Once you win an Academy Award it stays with you forever. The same can be said for Emmy’s, Grammy’s, Tony’s etc. Your following work, whether it’s an album, movie, or TV show will highlight that achievement. Hell, even if you get nominated you might get that recognition as well.
But what about your past efforts? You know, the ones that maybe weren’t all that great, bad even, or were ignored completely. What about them?
This brought me to the talents of Matthew McConaughey. The dude has been on something of a hot streak over the last few years and while I have always liked the guy, he rarely delivered. Now he’s in high demand. He did the fantastic True Detective and I was equally impressed with his work in Interstellar, following up his Best Actor win for Dallas Buyers Club.
But this being the “alright alright alright” guy I decided to look back at some of his more… less memorable efforts and advertise that Oscar win to see how it would look. Let’s peek into his mind to see what he’s thinking on these posters…

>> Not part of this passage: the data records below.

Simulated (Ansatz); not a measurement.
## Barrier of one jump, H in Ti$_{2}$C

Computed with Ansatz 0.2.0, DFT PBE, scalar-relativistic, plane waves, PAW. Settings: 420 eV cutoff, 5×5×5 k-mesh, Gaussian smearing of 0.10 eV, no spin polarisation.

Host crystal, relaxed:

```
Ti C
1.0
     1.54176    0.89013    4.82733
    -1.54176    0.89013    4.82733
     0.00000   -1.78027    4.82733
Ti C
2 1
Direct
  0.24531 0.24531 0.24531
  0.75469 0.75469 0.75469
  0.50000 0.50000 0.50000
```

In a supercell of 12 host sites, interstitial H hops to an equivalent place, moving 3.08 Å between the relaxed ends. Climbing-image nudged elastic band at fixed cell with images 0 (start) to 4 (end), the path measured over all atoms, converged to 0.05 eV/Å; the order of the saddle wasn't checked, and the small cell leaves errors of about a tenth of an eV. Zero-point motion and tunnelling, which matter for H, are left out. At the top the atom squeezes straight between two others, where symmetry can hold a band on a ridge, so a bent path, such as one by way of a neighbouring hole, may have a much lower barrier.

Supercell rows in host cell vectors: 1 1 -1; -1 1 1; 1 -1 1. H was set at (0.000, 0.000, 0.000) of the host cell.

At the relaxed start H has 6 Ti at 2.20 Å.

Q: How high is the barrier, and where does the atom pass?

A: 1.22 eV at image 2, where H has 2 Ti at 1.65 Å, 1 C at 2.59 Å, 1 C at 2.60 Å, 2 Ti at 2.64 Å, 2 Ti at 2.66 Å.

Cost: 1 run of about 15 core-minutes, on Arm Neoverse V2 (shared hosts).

“You know I’m a doctor because he wears glasses. Now you know I’m an Oscar winner too.”
What bothers me about this movie is that he picks out the colored M&M’s because he says that since chocolate is naturally brown the brown they have less artificiality in them…if he was a real doctor he’d know that to create brown you have to COMBINE multiple colors. They don’t just spray it with chocolate, it’s a candy-coated shell just like the rest of them…
“Hell yeah, I got skinny and won an Oscar years and years after this. Sorry Steve.”
Double whammy here with Penelope Cruz also getting a nod to her win for Vicky Cristina Barcelona.
“Hey Kate, remember that time I won an Oscar and you didn’t but probably should have over that movie Marcia Gay Harden was in that no one really saw?…Yeah, me neither. What’s this P.O.S. about again? 10 Days?!?? You’re not getting rid of me in 10 days! I played a guy who had aids for like … 10 years!”
“Is that a scarf you’re choking me with Jennifer? You can’t choke a future Oscar winner. It’s Ghosts of Girlfriends Past, not Oscar winners.”
“Ahhh Kate it’s OK, you’ve still got a ridiculously skinny body. Is this photoshopped? Alright, who gives a shit. I’m here for the tan… The title of this one now has double meaning… am I right!?”
“I’m sorry you all had to see Terry Bradshaw’s butt.”